So my earlier comment about observed was maybe not related to this issue, but is some other issue. I observed checkpointing failing on fwk394 with openPMD 0.12.0-alpha. It appears the exception was spawned here with message Chunks cannot be written for a constant RecordComponent. It occured when writing the first field E, particles were supposed to be done later. When I switched to 0.14.2 version, the same setup runs fine. I think now it should be using the other specialization of openPMDSpan? @franzpoeschel do you know if we still need both specializations, and if so is the default one correct?

I will now try on Hemera to reproduce exactly the issue Anton reported

sbastrakov commented 3 years ago

@Anton-Le sorry it took a bit long. I've now tried your setup on Hemera fwkt_v100 partition with its adios2/2.7.1-cuda112 and openpmd/0.13.2-cuda112-adios271 modules (standard in our profile in dev for that partition), and it seems to work.

Anton-Le commented 3 years ago

Weird. I will re-try it.

Anton-Le commented 3 years ago

I am still baffled with this on JWB. An updated simulation using 326ff5875fa58b819d3df707a89129baddddbf21 has produced the same (or similar) errors:

Unhandled exception of type 'St13runtime_error' with message 'Internal error: Encountered unknown datatype (switchType) ->35', terminating
[... repetitions omitted for brevity ...]
[cupla] Error: </p/project/pwfaradiation/lebedev1/picsrc/picongpu_10102021/include/pmacc/../pmacc/memory/buffers/HostBufferIntern.hpp>:71 
[cupla] Error: </p/project/pwfaradiation/lebedev1/picsrc/picongpu_10102021/include/pmacc/../pmacc/memory/buffers/Buffer.hpp>:69 
[cupla] Error: </p/project/pwfaradiation/lebedev1/picsrc/picongpu_10102021/include/pmacc/../pmacc/memory/buffers/Buffer.hpp>:69 
[cupla] Error: </p/project/pwfaradiation/lebedev1/picsrc/picongpu_10102021/include/pmacc/../pmacc/memory/buffers/Buffer.hpp>:69 

The simulation is still the same one that has been running with a "pre-openPMD radiation" version of PIC, just with a modification of the electron temperature and a recompilation using the new PIConGPU.

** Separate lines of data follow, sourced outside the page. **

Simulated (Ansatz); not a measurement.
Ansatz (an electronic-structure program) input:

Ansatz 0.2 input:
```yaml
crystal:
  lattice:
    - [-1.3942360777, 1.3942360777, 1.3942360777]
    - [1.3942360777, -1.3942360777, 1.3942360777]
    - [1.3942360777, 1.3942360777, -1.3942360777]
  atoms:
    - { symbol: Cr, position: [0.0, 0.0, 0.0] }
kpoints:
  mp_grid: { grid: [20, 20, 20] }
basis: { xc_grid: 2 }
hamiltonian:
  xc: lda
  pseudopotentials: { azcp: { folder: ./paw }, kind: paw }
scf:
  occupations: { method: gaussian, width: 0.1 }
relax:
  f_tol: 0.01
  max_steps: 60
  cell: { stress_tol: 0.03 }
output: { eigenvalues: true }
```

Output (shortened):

The folowing modules have been used

module load GCC/9.3.0
module load CUDA/11.0
module load CMake/3.18.0
module load ParaStationMPI/5.4.7-1
module load Python/3.8.5
module load Boost/1.74.0
module load HDF5/1.10.6

to compile the required libraries: ADIOS 2: 2.7.1.436 , BLOSC: 1.21.0 (also 1.15.0), OPENPMD: 0.14.2 , PNGWRITER: 0.7.0.

franzpoeschel commented 3 years ago

I seem to have missed this issue somehow

I think now it should be using the other specialization of openPMDSpan? @franzpoeschel do you know if we still need both specializations, and if so is the default one correct?

We need both specializations as long as we support openPMD 0.12.* The plan is to soon bump the minimum required version to the upcoming 0.14.3 (see yesterday's dev meeting)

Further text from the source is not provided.